Join us for Reedley College Hour, Sept 30, 1-2 pm onZzoom as we hear from Tribal Elder and Educator, Ron Goode.

In conjunction with the RC Literary Arts Speakers Series and One Book One College Program, Mono Tribe Leader and Instructor Ron Goode will share his perspectives on the role of fire and forest management with us during the Final College Hour in September. Ron has been featured on PBS and is a retired Community College Instructor in Ethnic Studies. He was inducted in the Clovis Hall of Fame for his work in Education and Community Service in 2002.

Selected as CA Indian Education Teacher of the Year in 2006 and 2007, Mr. Goode was also nominated for the Who’s Who of America’s Teachers. Goode author of an ethnobotany book on native plants and resources, Cultural Traditions Endangered, 1992. A second book on cultural ecology is in the works. He has co-authored books, articles, and curriculum, including a book on Black Oak Restoration with Dr. Jonathan Long.In 2017-2018 Goode was the Coordinating Lead Author for the Tribal Indigenous Communities Climate Change Assessment as a new report of the California 4th Climate Change Assessment.

Mr. Goode is on the Native American Advisory Committee for the Department of Water Resources for the California Water Plan Update, and a co-founder and Summit Chair of the California State Agencies and CA Tribes - Water Summit for 2009, 2013, and 2018.

Mr. Goode volunteers his time with five collaborative and tribal forums enhancing the ecological environment, watersheds, and cultural resources of the forests, Parks, and tribal lands. Along with his tribal members, he has been involved in restoring cultural resource sites including meadows, oaks, and cultural resources on Forest Lands over the past twenty-five years. In 2018 Goode and the Tribe negotiated a “Master Cost Share Agreement” with the Sierra National Forest, which will open up Cultural Burning practices and training certifications corresponding to the work they do on the Forest.

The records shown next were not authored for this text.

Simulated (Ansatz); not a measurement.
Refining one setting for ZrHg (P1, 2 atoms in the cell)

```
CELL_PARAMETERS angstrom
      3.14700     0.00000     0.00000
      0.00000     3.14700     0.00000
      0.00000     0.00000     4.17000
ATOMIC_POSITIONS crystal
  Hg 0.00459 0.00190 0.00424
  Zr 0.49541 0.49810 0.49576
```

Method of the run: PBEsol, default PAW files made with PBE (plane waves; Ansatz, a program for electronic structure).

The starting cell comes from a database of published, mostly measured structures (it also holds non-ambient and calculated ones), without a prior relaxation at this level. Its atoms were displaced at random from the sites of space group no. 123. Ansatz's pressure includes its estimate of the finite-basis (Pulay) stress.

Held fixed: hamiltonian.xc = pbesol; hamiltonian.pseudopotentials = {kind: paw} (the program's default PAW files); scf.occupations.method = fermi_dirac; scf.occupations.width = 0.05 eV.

Mr. Goode, and his tribal and ecological team, have been conducting Cultural Burns with Sequoia Park, Bass Lake Ranger District Sierra National Forest, Cold Springs Rancheria, Private and Tribal Lands in Mariposa with the Mariposa Miwok Tribe. Mr. Goode continues to share information at Universities, Colleges, Seminars, Webinars, via Zoom and other Internet venues. We are grateful to have this opportunity to hear from him as we all begin to better understand the implications of climate change and the increase in wildfires in our own geography.